The Fourth Design Wave

The pace of change in technology, especially in electronic systems, is so rapid and relentless, that we rarely get a chance to pause and look at the big picture.  We have experienced such a cascade of smart, mobile, cloud-enabled products in recent years, that the longer-term patterns in design are not always clear.  It is worthwhile, however, to look briefly at the longer arc of history in electronic design, from the emergence of radio and telephone technology to today, and to anticipate the spread of machine learning and artificial intelligence into our daily lives.

At the risk of oversimplifying a rich tapestry of invention, productization, economic transformation and dead-end developments, we discern three waves of essential electronic design, and the onset of the fourth, as shown below.  Each successive wave does not replace the prior dominant design technology, but builds on top it.
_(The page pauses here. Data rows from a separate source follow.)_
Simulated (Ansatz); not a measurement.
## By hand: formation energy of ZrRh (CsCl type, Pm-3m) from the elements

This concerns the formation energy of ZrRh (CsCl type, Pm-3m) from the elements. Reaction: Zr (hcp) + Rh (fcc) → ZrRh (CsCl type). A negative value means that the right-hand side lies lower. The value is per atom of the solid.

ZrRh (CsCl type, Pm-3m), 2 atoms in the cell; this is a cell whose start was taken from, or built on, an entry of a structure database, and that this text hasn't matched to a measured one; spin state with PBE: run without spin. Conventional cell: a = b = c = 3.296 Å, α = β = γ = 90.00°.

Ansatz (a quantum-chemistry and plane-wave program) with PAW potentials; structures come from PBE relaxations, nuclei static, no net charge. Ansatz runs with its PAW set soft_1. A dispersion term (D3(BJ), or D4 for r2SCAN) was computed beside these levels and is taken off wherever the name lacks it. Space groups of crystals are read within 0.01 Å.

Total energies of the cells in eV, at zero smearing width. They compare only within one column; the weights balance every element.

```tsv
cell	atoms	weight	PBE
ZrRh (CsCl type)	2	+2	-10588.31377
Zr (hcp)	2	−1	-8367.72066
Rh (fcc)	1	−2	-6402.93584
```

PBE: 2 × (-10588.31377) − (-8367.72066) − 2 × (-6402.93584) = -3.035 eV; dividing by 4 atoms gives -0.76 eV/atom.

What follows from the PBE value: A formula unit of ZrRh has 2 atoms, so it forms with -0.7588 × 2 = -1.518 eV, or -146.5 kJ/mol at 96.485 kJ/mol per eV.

Four Waves of Electronic Design
Four Waves of Electronic Design

The first wave is analog circuits, starting with vacuum tube technologies found in early radios, television and radar in the 1930s and 40s but becoming fully levering transistors as they came along, first as discrete devices, then in ICs.  Today, analog circuits are crucial important in electronic design, with increasing IP reuse as a basic design method for leveraging analog expertise.

The second wave, naturally, is digital design, fully emerging in the 1960s, with discrete transistors, and then TTL components.  In the VLSI era, design transitioned to RTL to gain productivity, verifiability, portability and integratability in system-on-chip.  Today, large fractions of the digital content of any design are based on IP reuse, as with analog circuits.  The remarkable longevity of Moore’s Law scaling of cost, power and performance, has driven digital designs to extrarordinary throughput, complexity and penetration in our lives.

The third wave – processor-based design – really started with digital computers but became a widespread force with the proliferation of the microprocessor and microcontroller in the late 1970s and 1980s.  The underlying digital technology scaling allows the processors grow by roughly one million fold in performance, enabling the explosion of software that characterizes the processor-based design wave.  Software has move inexorably from assembly language coding, to use of high-level languages and optimizing compilers, to to rich software reuse in processor-centric ecosystems, especially around specific operating systems, and to the  proliferation of open-source software as a major driver for cost-reduction, creativity and standardization in complex software systems.

We are now on the cusp of the fourth wave – cognitive computing.  The emergence of large data-sets, new hardware and methods for training of complex neural networks, and the need to extract more insight from ambiguous video and audio, all have helped drive this fourth wave.  It will not replace the prior three waves – we will certainly need advanced design capabilities in analog, digital and processors-plus-software, but these will often be the raw building-blocks for constructing cognitive computing systems.  And even when deep learning and other cognitive computing methods form the heart of an electronic system, these other types of design will play complementary roles in communication, storage and conventional computing around the cognitive heart.  The acknowledgement of the power of cognitive computing is a very recent development – deep neural networks were an obscure curiosity four years ago – but we can anticipate rapid development, and perhaps dramatic change.  In fact, it seems likely that many of today’s hot network structures, training  methods, data-sets and applications will be obsoleted several times over in the next ten years.  Nevertheless, the underlying need for such systems is durable.

Archeologists understand that the proliferation, economics, and even culture of a community is often driven by the characteristic tools of the group.  The variety and usefulness of electronic systems is inevitably coupled to the availability of design tools to rapidly and reliably create new systems,  In the figure below, we show a few of the key tools that typify design today in the analog, digital and processor-based layers.

Current key tools for design
Current key tools for design

The cognitive computing community fully appreciates the need for robust, easy-to-use tool environments, but those emerging tool flows are often still crude, and rarely cover the complete design development cycle from concept and data set selection, to deployment, verification and release.  It seems safe to predict that major categories will cover training, network structure optimization, automated data curation, with labeling, synthesis and augmentation,  and widespread licensing of common large data-sets.  In addition, we might  expect to see tools to assist in debug and visualization  of networks, environments for debug and regression testing, and new mechanisms to verify the accuracy, robustness, and efficiency of training networks.  Finally, no complete system or application will consist of a single cognitive engine or neural network – real systems will comprise a rich mix of conventionally programmed hardware/software and multiple cognitive elements working together, and often distributed across the physical environment, with some elements close to myriad sensors and others deployed entirely in the cloud.  We can easily see the eventual evolution of tools and methods to manage those highly distributed systems, and perhaps relying on data-flows from millions of human users or billions of sensors.

So the fourth wave seems to be here now, but we cannot yet hope to see its ultimate impact on the world.